The scientific briefing with Luke Boulter
They can walk, talk and carry a tray of coffee: the new generation of robotics is here, but how far do they live up to 1970’s sci-fi predictions: are robots set to take over the world, or are we taking giant steps into mechanical servitude?
It is tricky at best to exist nowadays without having experienced robotics at some point, from the car you may drive, constructed on a robotic production line, to the antibiotics you take, cultured using a robotic system. It will, however, in the coming years and decades become increasingly obvious that robots walk amongst us. At present there are some 1.5million domestic robots. Known as Roomba and Scooba, these robots are about the size of a small dinner plate and will happily wheel around a room either vacuuming your carpet or mopping your floors. Okay, not quite the submissive android of TV, but the technology used by these robots is extraordinary; Set them down on any piece of ground and they will survey the area by trial and error, creating a virtual map of the floor plan; next time the robot is set down it will adhere to this floor plan, ‘knowing’ where obstacles are and how to avoid them. These technologies are not just for the domestic situation, but are of benefit in bomb disposal and isolating the survivors of earthquakes.
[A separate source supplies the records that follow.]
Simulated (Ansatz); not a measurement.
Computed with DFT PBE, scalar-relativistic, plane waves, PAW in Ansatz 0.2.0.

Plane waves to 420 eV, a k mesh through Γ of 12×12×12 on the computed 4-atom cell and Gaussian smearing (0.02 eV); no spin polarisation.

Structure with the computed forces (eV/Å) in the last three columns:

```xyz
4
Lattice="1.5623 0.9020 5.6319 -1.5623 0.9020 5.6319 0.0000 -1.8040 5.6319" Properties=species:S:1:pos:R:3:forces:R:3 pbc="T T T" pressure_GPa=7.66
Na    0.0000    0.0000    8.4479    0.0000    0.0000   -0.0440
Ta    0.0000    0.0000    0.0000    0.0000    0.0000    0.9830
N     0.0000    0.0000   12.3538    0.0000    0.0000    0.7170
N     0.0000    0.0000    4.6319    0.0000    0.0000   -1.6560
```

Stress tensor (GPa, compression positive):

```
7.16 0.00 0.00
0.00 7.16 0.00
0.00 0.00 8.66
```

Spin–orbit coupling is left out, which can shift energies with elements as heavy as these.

There seems to be a notion that an effective robot must be human-like, should stand like us and act like us, in essence it should be us, but an us we can command and dominate. The problem with this theory is that we have evolved over hundreds of millions of years and that for each evolutionary ‘success’ many species have fallen along the wayside, but still we try to impersonate evolution by building humanly biased robot and, it must be said, to some success. Honda’s Asimo robot is wonderfully humanoid- it has flexible joints, doesn’t seem to struggle when walking, but has a gait that is regimented and plodding. Fortunately there is an answer to this, human legs work in a pendulum type way, there is very little muscular involvement once we are on the move, instead we allow gravity to do what it does best.
Based on this idea, Tad McGeer of Simon Frasier University attempted to produce the whole walking step using what is an almost passive process. The Cornell walker uses passive walking strides more like a human than Asimo and uses up to 15 times less energy than its motorised counterpart. There are flaws in the human based idea, as passive walking only works on a consistent terrain, thus the robot couldn’t really change from gravel to carpet without toppling over. Passive walkers cannot control their direction either, so once on the move, the robot can’t turn around and head somewhere else.
Overcoming cumbersome walking is one thing, but if a robot is really meant to be humanoid then it should be able to talk like one. Waseda Talker in Japan is one of the first robots to use a mechanically synthesised voice. Compressed air is forced over a synthetic vocal tract and tongue which, coupled with a contortion on the mouth, allows the robot to form sounds without resembling the BT talking clock. This technology is still in its infancy but if successful the long term implications are immense. Initially we would have robots that, when the robot brain catches up, have the potential to talk to us, but we would also have the means to allow people with damaged vocal chords to talk again. In the past six years scientists have managed to form all 50 Japanese speech sounds.
So robots can walk and talk, but do we really just want a mechanised Mrs. Haversham wandering darkly around college halls? Robots without hands lack the essential dexterity to perform all of the tasks required of them, so robotic limbs are a key area of research. Despite being massively complex, scientists at MIT have planned to have a robotic limb with the dexterity of a six year old child before 2020. The limb should be able to tie a shoe lace and turn a page without being programmed to do so. The robot will rely on over 150 sensors per finger and calculate the relative pressures and movements it is applying and combine these in order to achieve its goal.
The combined robotic idea will achieve a mechanistic humanoid, who can at least in theory walk, talk and act like us (providing that ‘electronic brains’ catch up with the rest of the machine). Despite all this, how do you actully make a robot live? You give it an organic component…such as a slime mould!
A bright yellow slime mould has been put in the pilot seat of a six-legged robot. The slime (Physarum polycephalum), which naturally shies away from light, controls the robot’s movement so that it too keeps out of light.
Klaus-Peter Zauner at the University of Southampton says the idea is to find simpler ways to control a robot’s behaviour. The mould uses a network of tubules to sense its environment and decide how to respond to it.
Researchers grew slime in a star shape on top of a circuit and connected it, via a computer, to the six-legged machine. Any light shone on sensors mounted on the robot were used to control light shone onto one of the six points of the circuit-mounted mould, each point corresponding to the limb of the robot. As the slime tried to get away from the light its movement was sensed by the circuit and used to control one of the robot’s six legs. The robot then scrabbled away from lights as a mechanical response of the mould.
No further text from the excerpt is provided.